Biden to speak Thursday at Independence Hall
WASHINGTON — President Joe Biden is set to use a prime-time address Thursday to frame the upcoming midterm elections as part of an ongoing battle for the “soul of the nation” — a reprise of his 2020 campaign theme.
White House officials said that in the speech at Independence Hall in Philadelphia, less than 10 weeks before the midterms, Biden will hark back to the 2017 white supremacist protest in Charlottesville, Va., which he says brought him out of political retirement to challenge Trump.
“The president thinks that there is an extremist threat to our democracy,” said White House press secretary Karine Jean-Pierre on Wednesday. “It’s not stopping. It’s continuing.”
Biden allies stressed that while the president was set to condemn “ultra-MAGA” Republicans, he was not rejecting the entirety of the GOP and would use his remarks to call on traditional Republicans to join him in condemning Trump and his adherents.

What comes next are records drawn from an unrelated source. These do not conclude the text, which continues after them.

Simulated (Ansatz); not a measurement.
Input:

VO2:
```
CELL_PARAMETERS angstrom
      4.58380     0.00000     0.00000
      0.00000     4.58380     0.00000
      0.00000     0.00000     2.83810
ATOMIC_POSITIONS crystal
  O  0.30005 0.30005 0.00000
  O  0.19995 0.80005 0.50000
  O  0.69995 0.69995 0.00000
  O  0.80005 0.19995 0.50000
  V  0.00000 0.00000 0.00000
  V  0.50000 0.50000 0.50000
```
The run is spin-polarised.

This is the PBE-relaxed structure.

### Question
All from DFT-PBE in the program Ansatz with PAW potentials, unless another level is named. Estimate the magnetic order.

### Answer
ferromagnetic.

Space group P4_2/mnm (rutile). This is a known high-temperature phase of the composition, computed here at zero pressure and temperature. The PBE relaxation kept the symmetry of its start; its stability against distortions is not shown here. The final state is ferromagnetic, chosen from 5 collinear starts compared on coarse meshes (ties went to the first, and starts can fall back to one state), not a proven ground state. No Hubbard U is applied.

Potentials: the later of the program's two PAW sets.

Still, he faces a balancing act, as more than 74 million Americans voted for Trump in 2020.
Biden’s appearance is being billed as an official, taxpayer-funded event, a mark of how the president views defeating the Trump agenda as much as a policy aim as a political one.
The major broadcast television networks are not expected to carry the address live.
Jean-Pierre said Biden was holding the event in prime time because he believes “we need to save the core values of our of our country.”
House Minority Leader Kevin McCarthy announced he would speak in Scranton on Thursday afternoon on “Biden’s assault on the soul of America,” accusing the president of planning to “continue to disparage hard-working Americans.”
“Joe Biden is the divider-in-chief and epitomizes the current state of the Democrat Party: one of divisiveness, disgust, and hostility towards half the country,” said RNC Chairwoman Ronna McDaniel.
Biden’s trip to Philadelphia will be one of three presidential visits to the state within a week, a sign of its importance in the midterms, with competitive Senate and governor’s races. Trump will have a rally there this weekend.
The White House hopes to use the Philadelphia speech to unite familiar themes of Biden’s presidency under one banner: holding out bipartisan legislative wins on guns and infrastructure as evidence that democracies “can deliver,” pushing back on “extreme” GOP policies on guns and abortion that are out of step with most people’s views, and rejecting efforts to undermine confidence in the nation’s election or diminish its standing abroad.